Today I finished the ‘Tricolour Centaur (French Flag Centaur), so named by Kim Tonelli because it uses the red, white and blue of the French Flag, plus a pink and black.

This sculpture follows the imagery of the paintings with a series of eyes and suggestions of ‘face’ mapped across the Centaur form. For me, it is like ‘Cubism in 3D’ in that the surface image mimics the multiple viewpoints of Cubism with the added element of a 3D sculptural form.

As a completed form, I find it difficult to look at. What I mean by this is that it is difficult to ‘see’ the form as a totality in a single view. Of course, I can ‘see’ the entire sculpture, it is simply that I have no coherence for the overall form. The sculpture is only coherent when I look at it in small segments.

This fits with the earlier sculpture ‘Seated Woman on Centaur’, the viewer is challenged to look at the 3D form and the 2D form simultaneously. In some places on the form, the image is merely on a single surface plane (ie. Flat paint on one flat surface), and in other places uses several planes to define itself (ie. flat paint on more than one surface). The gestalt that is set up then forces the viewer to flick their view back and forth between the form and the image.
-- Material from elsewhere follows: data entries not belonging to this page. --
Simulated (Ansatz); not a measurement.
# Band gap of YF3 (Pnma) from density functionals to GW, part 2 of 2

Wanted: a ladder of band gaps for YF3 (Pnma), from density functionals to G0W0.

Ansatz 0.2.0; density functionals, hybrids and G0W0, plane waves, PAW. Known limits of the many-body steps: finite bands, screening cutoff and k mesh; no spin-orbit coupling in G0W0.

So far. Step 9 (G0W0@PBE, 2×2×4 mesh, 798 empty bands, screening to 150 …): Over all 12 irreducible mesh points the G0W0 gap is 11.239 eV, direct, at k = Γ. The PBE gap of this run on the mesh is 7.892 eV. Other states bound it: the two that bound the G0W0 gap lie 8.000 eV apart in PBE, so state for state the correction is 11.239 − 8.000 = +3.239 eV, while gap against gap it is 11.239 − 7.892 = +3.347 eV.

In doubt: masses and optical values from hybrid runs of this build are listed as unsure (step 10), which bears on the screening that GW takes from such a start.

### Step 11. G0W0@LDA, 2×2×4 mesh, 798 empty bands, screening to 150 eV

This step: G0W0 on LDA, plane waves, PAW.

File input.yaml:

Interestingly, with the sculpture ‘Seated Woman on Centaur’ sitting in front of me, as it has for the past few months, I can now ‘see’ it as a ‘coherent whole’, whereas I can’t do this with the newly completed form (not yet!).

This piece was exhibited at the Toorak Festival of Sculpture, 1 May to 30 May, Toorak Village Shopping Centre, Toorak Road, Toorak (Melbourne, Australia).